Delaware Federal Forum Provision Decision a Huge Win for Companies Planning IPOs
In a heavily anticipated decision, the Delaware Supreme Court this week reversed a lower court’s decision about the validity of federal-forum selection provisions (FFPs). Delaware corporations can now file registration statements to include provisions in their charters requiring that actions arising under the Securities Act of 1933 be filed in federal court — a win for companies that are preparing to go public.
More FFPs Since Cyan
FFPs essentially provide that federal courts are the sole forum for the resolution of any litigation asserting a cause of action arising under the Securities Act of 1933, which allows for private rights of action by shareholders of public companies. An FFP requires that any shareholder asserting a violation of Section 11 of the Securities Act of 1933 file such a claim in federal court. FFPs have become more common since the US Supreme Court’s March 2018 decision in Cyan, Inc., et al. v. Beaver County Employees Retirement Fund, et al that state courts have concurrent subject matter jurisdiction over class actions alleging Section 11 violations.

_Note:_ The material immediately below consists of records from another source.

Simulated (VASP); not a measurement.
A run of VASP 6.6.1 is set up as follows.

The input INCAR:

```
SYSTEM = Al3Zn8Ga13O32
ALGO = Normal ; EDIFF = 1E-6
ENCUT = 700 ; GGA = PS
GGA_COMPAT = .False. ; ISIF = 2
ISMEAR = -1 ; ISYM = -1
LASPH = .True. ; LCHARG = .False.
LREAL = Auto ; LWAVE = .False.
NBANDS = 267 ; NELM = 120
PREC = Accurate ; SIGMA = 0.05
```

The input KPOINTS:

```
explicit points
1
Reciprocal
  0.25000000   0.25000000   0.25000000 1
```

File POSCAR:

The Cyan decision has had significant implications for companies going public and their directors and officers liability (D&O) insurance coverage. In the two years since, newly public companies have seen Section 11 claims filed in federal courts, federal and state courts, and multiple state courts all at the same time, leading to skyrocketing defense and settlement costs. D&O insurers have become increasingly hesitant to insure — or competitively price — IPO D&O coverage.
The case before the Delaware Supreme Court, Matthew B. Salzburg et al. v. Matthew Sciabacucchi, involves three companies — Blue Apron Holdings, Inc.; Roku, Inc.; and Stitch Fix, Inc. — that included FFPs in their registration statements in connection with their planned initial public offerings. The Delaware Chancery Court previously held that these companies’ FFPs were invalid, but the state’s Supreme Court reversed the ruling, noting that FFPs enhance the policies underlying the Delaware General Corporation Law: Certainty, predictability, uniformity, and prompt judicial resolution of corporate disputes.
Long-Awaited Change
For two years, corporate America and D&O insurers have struggled to find a way to counter the effects of the Cyan ruling. This week’s decision could represent a breakthrough.
But it’s still unclear exactly what this ruling will ultimately mean. For one thing, it applies only to companies incorporated in Delaware; that means it applies to many companies, but certainly not all. It also remains to be seen whether the ruling will be appealed; if it is, the ban on FFPs could be reinstated.
Given that possibility, risk professionals should discuss the ruling with their insurance advisors and continue to develop D&O programs that can maximize protection for directors and officers. And they should make sure to understand the D&O claims process that will be followed regardless of the forum in which a Section 11 claim is filed.
For now, however, this ruling should be seen as a positive step for Delaware-incorporated companies planning or considering IPOs in the near future.